Fear God, for He is righteous in all His ways, he judges justly with mercy and compassion and loves each person equally, regardless of our fears or failings. When we fear only God, he gives us the courage and ability to live for the glory of God.

‘Now to him who is able to do immeasurably more than all we ask or imagine, according to his power that is at work within us, to him be glory in the church and in Christ Jesus throughout all generations, for ever and ever! Amen.’ (Ephesians 3:20-21)


‘I will proclaim the name of the Lord.

Oh, praise the greatness of our God!

He is the Rock, his works are perfect,

and all his ways are just.

A faithful God who does no wrong,

upright and just is he.’ (Deuteronomy 32:3-4)




Phobia image: (The Confidence Alchemist)

Come What May

Moulin Rouge has all the components of a tragic love story and has captivated people’s hearts – although not exactly for family viewing, it has wonderful imagery and music. The well-known song ‘Come What May’ sung between Satine, the highly-prized escort and Christian, the poor and humble writer, is meant to epitomise the meaning of true love.

This story is a classic – not just a 20th Century classic, but an ancient love story.

Elements of the Moulin Rouge story are also replicated in the passionate and intimate details in the book of Hosea, a man marries a woman who turns to prostitution, then saves her from that life, only to watch her reject him time and again to return to her former life. He does not give up on her and continues to love her and go after her, come what may.

The Lord said to me, “Go, show your love to your wife again, though she is loved by another man and is an adulteress. Love her as the Lord loves the Israelites, though they turn to other gods…” (Hosea 3:1)

This classic story is also replicated on a grand scale with the valiant rescue of the unfaithful nation in bondage, slaves to sin and suffering sickness. The book of Isaiah in the bible speaks of a nation like a prostitute, raped and pillaged by foreigners without hope for a future.1

It foretells of a future when a humble Christian would offer his undying love for ‘her’ and promises to save her from bondage, sin and suffering. The nation of Israel, under the spell of Satan and all the alluring temptations of life without God, painfully awaits the arrival of their Saviour who will cover over their shame and heal their sickness.
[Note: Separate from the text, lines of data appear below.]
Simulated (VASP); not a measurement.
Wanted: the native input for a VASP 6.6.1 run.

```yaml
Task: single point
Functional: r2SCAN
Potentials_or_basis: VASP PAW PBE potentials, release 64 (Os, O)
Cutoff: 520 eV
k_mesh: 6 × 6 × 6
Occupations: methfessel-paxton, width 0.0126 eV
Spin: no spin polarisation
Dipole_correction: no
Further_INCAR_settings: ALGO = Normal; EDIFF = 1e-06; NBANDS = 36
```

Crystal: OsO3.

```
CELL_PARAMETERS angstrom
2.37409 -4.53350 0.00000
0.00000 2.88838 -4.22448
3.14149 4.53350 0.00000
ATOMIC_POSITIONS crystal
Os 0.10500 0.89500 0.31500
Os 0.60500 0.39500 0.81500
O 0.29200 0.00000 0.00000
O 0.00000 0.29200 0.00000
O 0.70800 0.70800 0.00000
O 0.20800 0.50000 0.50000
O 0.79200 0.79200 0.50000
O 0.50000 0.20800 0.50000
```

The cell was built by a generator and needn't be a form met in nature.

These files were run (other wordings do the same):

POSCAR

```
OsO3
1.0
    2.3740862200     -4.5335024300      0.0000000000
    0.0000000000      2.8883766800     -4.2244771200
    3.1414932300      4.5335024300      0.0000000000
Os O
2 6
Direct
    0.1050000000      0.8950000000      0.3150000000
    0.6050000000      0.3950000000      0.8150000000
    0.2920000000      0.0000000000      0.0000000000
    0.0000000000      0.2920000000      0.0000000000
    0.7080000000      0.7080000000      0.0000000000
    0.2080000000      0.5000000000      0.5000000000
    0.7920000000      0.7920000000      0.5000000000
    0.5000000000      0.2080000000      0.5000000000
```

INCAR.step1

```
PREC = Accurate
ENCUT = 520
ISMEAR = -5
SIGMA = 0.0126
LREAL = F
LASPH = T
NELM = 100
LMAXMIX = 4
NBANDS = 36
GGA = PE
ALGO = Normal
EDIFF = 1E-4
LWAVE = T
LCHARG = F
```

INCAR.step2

God’s gift to man in Creation was a woman, in fact the only thing in creation that was not ‘good’ was the fact that man was alone. When God united man with a suitable helper, the creation of the world was complete and ‘it was good’ indeed! Perhaps the reason why God spoke these provocative stories through his prophets for us to read today in the bible, was to put this human union in its rightful place – that is, earthly relationships as subordinate to, yet perfected in our relationship with our Creator God.

‘In the (Old Testament), Yahweh regularly explains Himself by using imagery familiar to the time. Sometimes Yahweh even uses images associated with other gods to emphasize that He – and not the gods of other nations – has authority over the earth. This poetic exchange would have served as an inter-cultural exchange between the Israelites and their neighbours.’2

This borrowed imagery from stories like Moulin Rouge and Les Miserables serve as an inter-cultural message to us today.

In ancient days, the ‘gods of fertility’ and the practice of sexualized rites of passage by foreign nations who worshipped idols were so common-place, I wonder whether this is why prostitution is the oldest occupation. Humans have forever turned away from God to worship other idols – physical intimacy, a gift from God created to be ‘good’, is an insurmountable idol that puts a barrier between us and our relationship with God today in our world.

“All her idols will be broken to pieces;
    all her temple gifts will be burned with fire;
    I will destroy all her images.
Since she gathered her gifts from the wages of prostitutes,
    as the wages of prostitutes they will again be used.” (Micah 1:7)

In the book of Song of Songs, the detail in the story would make anyone blush; it seems unreal that the story could possibly be related both to a courting or married couple and also to God’s relationship with his people. It paints a picture of intimacy between a couple completely in love with one another, intent on keeping the vow to love one another come what may. But when human relationships become broken in their lifetime, the lofty aim to love one another until our dying day falls short of the mark – the first Christian, Jesus Christ, is not only able to save and restore and heal, but has loved us to His death. Marriage vows are made ‘until death do us part’, but the Saviour of our soul loves us not just until our death, but until the end of time. His marriage gift is eternal life for those who seek Him and remain faithful to Him.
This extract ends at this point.